Tuesday, December 29, 2009

Discovery of the Year!!

I hope someone gets to read carefully into this......
and gets to share this notion that may have just liberated me infinetly...

For all these years of being hindered.... All was needed to be instilled in me was the simple idea that...


Built up Fear is the Worst part of anticipated Pain.....

Simple yet the answer to all....I'll leave you with that to ponder upon....

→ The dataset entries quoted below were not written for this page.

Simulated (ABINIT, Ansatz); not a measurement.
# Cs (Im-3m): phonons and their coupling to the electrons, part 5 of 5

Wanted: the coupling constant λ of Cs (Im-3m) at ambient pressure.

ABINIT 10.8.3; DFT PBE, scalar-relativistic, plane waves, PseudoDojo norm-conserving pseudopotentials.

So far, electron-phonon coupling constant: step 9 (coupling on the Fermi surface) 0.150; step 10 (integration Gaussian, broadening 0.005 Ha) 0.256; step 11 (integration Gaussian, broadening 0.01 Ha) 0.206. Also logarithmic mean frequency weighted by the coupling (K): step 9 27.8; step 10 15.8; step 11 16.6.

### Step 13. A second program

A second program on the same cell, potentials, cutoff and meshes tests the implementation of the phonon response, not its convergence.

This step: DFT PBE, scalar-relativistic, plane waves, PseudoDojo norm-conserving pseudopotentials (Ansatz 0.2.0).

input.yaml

But before i do so, allow me to just throw a few questions your way...
What is the use of life if it was not lived up with all that you own..?
If experiences were not received in full and granted a passage right through you....?
If you did not feel detached by the very fact that you were able to embrace....?
If you did not see the momentary gratification for what it is..?
If you did not know how to turn these treasured moments into a lifetime companion.... Just think about it, What is the use if you did not know how to keep by learning how to let go?

Make it meaningful by making it memorable.....
Allow it to get fullfilled by remembering its only temporary....

Glance at your past with a smile, live your present and future with a bigger one....

Enjoy....

Wednesday, December 23, 2009

A new Beginning

I was determined to have my first post of 2009 one that comes with a positive note..
Cynically i am grateful that i had a surfacing moment before the year decided to wrap up,
Im not sure what poetical attempts will flow but i just thought i would archive an uncovering or two that my year had brought on my plate so far,
Believable or not... my year has just told me that, a tearful smile is plausible... Fearful Risk is way overrated.. and maybe Cliche is in essence a bittersweet symphony all along....

I profoundly just found out that Euphoria isn't a mystical myth... nor only realized by a delirious mind...wow... but it is quite unreal to find out that your own formula of ecstasy can be comfortably relived virtually and indefinitely ..


I am so grateful to have lived much with a story to tell..


I don't know about the rest of the world but i am more than ready to acknowledge & admit that....
I'm not near perfect nor i want to be...
My life has simply unraveled into true friendships and everlasting loving family..
I am proud of what i am and of what i am yet to be...
I confidently define my mistakes ...and Regret is no longer part of my vocabulary

At the end of it all.... and putting all grand statements aside... i can easily admit that my daily happiness is simply summarized....in a fresh cup of coffee, an awakening breeze, a reflective moment, a whispered prayer, a hidden smile and a determined thought that today will hold nothing less rewarding than last....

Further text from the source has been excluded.